Some Notes on Clustering
Available Clustering Options
Any clustering method that comes from the Scikit-learn clustering module
Shared Nearest Neighbor clustering (implemented by us inside of the
cfl.clustering_methods
submodule)Any other module that uses the same interface as a Scikit-learn clusterer
Recommendations for Choosing a Clusterer
DBSCAN and KMeans are the two clustering methods we’ve worked with the most, so unless you have a reason to choose another, maybe stick with one of those.
KMeans - Advantages: only one parameter to tune, meaning of parameter (# of clusters) is pretty intuitive - Potential Disadvantages: can only detect globular clusters, forces the user to choose the number of clusters (a goal of CFL is to detect number of macrovariables without supervision)
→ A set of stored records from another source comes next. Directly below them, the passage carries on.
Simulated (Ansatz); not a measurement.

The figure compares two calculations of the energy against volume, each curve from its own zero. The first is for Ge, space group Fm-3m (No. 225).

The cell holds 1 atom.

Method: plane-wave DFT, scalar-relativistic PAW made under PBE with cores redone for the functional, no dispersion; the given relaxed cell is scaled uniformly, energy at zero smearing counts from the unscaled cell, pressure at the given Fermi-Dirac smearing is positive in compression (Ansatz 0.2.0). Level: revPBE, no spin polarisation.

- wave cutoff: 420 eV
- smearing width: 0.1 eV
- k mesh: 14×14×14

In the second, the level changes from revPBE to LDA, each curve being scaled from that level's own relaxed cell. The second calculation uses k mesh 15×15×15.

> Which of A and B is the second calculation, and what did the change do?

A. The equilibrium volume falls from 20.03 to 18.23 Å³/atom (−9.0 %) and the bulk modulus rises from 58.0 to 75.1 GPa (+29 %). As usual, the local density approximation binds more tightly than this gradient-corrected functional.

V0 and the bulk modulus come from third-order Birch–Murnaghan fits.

DBSCAN - Advantages: does not force you to pre-define number of clusters, can detect clusters of any shape, you can maybe get away with only tuning one parameter (eps) - Disadvantages: has two parameters (eps and min_samples) (even though eps is more important to tune than min_samples), can be tricky to tune well, may not correctly distinguish two clusters if there is overlap between the clusters
Shared Nearest Neighbor - a derivative of DBSCAN designed to perform well on high dimensional data
Optuna is one of various tools that you can use to select clustering hyperparameters.